In the proposed design, two degrees of freedom were added: the knee joint and the flipper joint. In each limb, there are two muscles. Figure 2 shows the actuation mechanism of FROBOT. The main muscles are responsible for the drag forces, while the antagonistic muscles create the lift force and enable the limbs and flippers to return their original positions. The sequential control of these muscles are time-bound and are activated when the other muscles are off. A deliberate delay of few hundred milli seconds has been added in the software to ensure the settling of each muscle wire.

Fig. 2
figure 2

Working mechanism; top left figure displays actuation pattern for synchronous swimming, top right figure displays model of absolute and relative positional taking into account center of mass and absolute frame points, and bottom right figure displays dual approach of thrust generation with full stroke operation (S1 and S3 are the main muscles for lift force generation, S2 and S4 are the antagonistic muscles responsible for drag force generation)
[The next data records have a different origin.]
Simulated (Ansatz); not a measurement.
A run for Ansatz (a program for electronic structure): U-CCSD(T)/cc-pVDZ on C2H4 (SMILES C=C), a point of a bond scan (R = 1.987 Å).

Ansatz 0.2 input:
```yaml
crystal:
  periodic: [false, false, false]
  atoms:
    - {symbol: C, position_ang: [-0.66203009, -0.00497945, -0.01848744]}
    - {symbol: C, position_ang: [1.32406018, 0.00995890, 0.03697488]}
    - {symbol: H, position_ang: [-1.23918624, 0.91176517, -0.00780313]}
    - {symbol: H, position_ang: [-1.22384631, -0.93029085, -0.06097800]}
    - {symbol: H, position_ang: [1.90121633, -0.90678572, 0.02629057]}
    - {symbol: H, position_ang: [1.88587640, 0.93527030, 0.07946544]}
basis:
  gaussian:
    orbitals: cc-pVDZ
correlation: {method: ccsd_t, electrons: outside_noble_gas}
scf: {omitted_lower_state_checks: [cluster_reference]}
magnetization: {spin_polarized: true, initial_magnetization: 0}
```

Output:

In order to make sure, the muscle wires get the required heat level and the overall body of the frog is not damaged. The thermal characterization was carried out using IR thermal camera (FLIR ONE), S1Movie. Figure 3a shows the images taken from the video captured by high-definition imaging device. On the application of voltage to the FROBOT, the current starts flowing which causes the temperature to rise. A gradual increase in the heat can be seen in both, the front and back limbs. As a result of the muscular wires being imbedded in the limbs, the temperature increase may appear to be intermittent, but it really takes time for the limbs to reach their maximum temperature. The FROBOT gains an advantage from this as well because it has no discernible impact on the temperature of the water in which it swims.

Fig. 3
figure 3

a Thermal characterization sequential images taken from Smovie1, b temperature change of muscle wire (with 0.1, 0.2, 0.3 mm diameter), c temperature response against different current supply with voltage being constant, d resistance vs temperature of muscle wires with different diameters

The selection of a specific muscle wire with diameter plays important role, such as the thrust generation, temperature rise and resistance of the wires at specific time. For this, three muscle wires with diameter of 0.1, 0.2 and 0.3 mm were heated using 5 V 1A supply. As shown in Fig. 3b, the wire with 0.3 mm has relatively better heating response and proves to be better candidate for precise control of the speed and its ability for long life. Moreover, Fig. 3c shows the temperature response of 0.3 mm muscle wire against different current supply. Based on the results, 1A, being the better supply was selected. Resistance of the muscle wire, in addition to the temperature, was used for the feedback, which enabled the control of speed and direction of the swimming (asynchronous swimming). Figure 3d shows the resistance response of different muscle wires against increase in the temperature. Although there is not a big difference in the resistance variations, yet the muscle wire with diameter of 0.3 mm has significantly stable response.

Moreover, the simplified model inspired from natural frog is shown in Fig. 2b. Three angles at the back limbs (hip joint, knee joint and flipper joint) play a significant role in the swimming of the frog. However, for the design of FROBOT, the model was deliberately kept simple with ignoring the hip joint which could have added more complexity to the mode. For the front limbs, only one angle of limb joint was considered. The force exerted by each limb is dependent on the velocity of exertion as given in Eq. (1).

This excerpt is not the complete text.